When news broke that Turner Classic Movies would be airing Elia Kazan’s 1957 film A Face in the Crowd following the inauguration, the connection was immediately made that this particular piece of programming may be a wink-nod protest action for film lovers. TCM denies there’s a correlation between the inauguration and the film’s airing (it’s actually to commemorate actress Patricia Neal’s birthday), but it’s difficult to think about Andy Griffith’s portrayal of a swaggering loudmouth — whose tells-it-like-it-is treachery turns into a successful populist political moment — and not think of Donald J. Trump.

An early, haunting scene in the film has Larry Rhodes (Griffith) talking smack about a mattress company sponsor on the radio. The mattress company withdraws from its advertising agreement, erroneously thinking that informed citizens would do better than to back an ad-libbing drunk who gets off on insulting people. Instead, people take to the streets to burn their mattresses — this is a film that reveals how quickly good people can be taken in by unleashed, charming megalomaniacs.

As we huddle around our laptops and watch important films like Kazan’s, it’s necessary to remember that the very existence of these films tells us that this has all happened before. In some way, in some place, what we fear under a Trump presidency has already been documented in film.

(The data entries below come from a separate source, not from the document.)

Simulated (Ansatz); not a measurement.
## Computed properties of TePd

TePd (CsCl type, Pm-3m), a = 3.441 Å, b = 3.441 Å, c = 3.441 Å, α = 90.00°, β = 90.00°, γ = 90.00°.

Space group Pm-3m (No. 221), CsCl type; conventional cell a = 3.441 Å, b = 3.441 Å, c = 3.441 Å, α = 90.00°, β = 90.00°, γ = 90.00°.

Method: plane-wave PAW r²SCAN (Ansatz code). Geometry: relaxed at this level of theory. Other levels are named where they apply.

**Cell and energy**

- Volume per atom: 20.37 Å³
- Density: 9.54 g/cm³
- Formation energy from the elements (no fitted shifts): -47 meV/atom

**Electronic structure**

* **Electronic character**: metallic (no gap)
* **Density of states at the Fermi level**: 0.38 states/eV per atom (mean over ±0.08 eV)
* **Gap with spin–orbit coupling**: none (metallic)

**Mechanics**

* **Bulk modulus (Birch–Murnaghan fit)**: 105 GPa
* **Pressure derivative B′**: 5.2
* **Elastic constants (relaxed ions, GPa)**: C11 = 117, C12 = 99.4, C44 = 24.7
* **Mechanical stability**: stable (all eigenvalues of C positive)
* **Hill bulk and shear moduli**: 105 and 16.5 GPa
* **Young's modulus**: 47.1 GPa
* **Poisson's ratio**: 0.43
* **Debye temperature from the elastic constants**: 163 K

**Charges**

Andy Griffith as charming megalomaniac Larry Rhodes; Credit: Newtown Productions

Andy Griffith as charming megalomaniac Larry Rhodes; Credit: Newtown Productions

Last week, I wrote about the deeper history behind George Cukor’s 1944 film Gaslight — from which we derived the term gaslighting — and how the play on which the film was based is really about anti-fascism. But every time Trump tweets something provoking foreign nations or congratulating himself for doing something he never actually did, I can think of a different movie that perfectly explains his behavior and puts it in context.

Late last year, at the L.A. Press Club’s National Arts & Entertainment Journalism Awards, Angela Lansbury was the honoree and was asked onstage in front of hundreds of people, “Do you think Donald Trump is the Manchurian candidate?” She laughed and threw her head back, replying, “Oh God, I hope not!” We were talking about a movie — The Manchurian Candidate — but we all knew what that question really meant: Do you think Trump is compromised by foreign agents? The film’s title has become a shorthand to talk about a complex problem, like a secret language created by artists to undermine their would-be oppressors.

From The Dead Zone and Dr. Strangelove to The Pelican Brief, Miss Sloane, Erin Brockovich, Bulworth, Brazil, All the President’s Men and, yes, even Death Race 2050 and Escape From New York, we find in movies a solace that what’s happening now has either already happened or been prophesied in film. The shared experience of watching these movies reminds us that we’re not alone, that there are so many like us who’ve devoted hundreds of hours committing these stories to celluloid so that others in the future can see the light. I can’t imagine possessing any sanity right now without these kinds of movies that depict decency and morality as the norm and robber baron loudmouths as wicked and aberrant. These movies mirror back to us the grotesqueness of humanity when seduced by greed and power. What would we say to one another without Gaslight, if the playwright Patrick Hamilton hadn’t watched a decade of Nazi propaganda ravage his home and gotten the support to pen an allegorical play about it? How would we find the words?

In addition to the many unnecessary and unjust budget cuts on Trump’s agenda, his administration now seeks to abolish the National Endowment for the Arts as well as the National Endowment for the Humanities and PBS. Taking away our ability to create art means taking away our language. Hollywood now has a heavy obligation: Make films that grant us a new vocabulary to tackle an unprecedented danger. We’ll sure have some inspiration after this inauguration.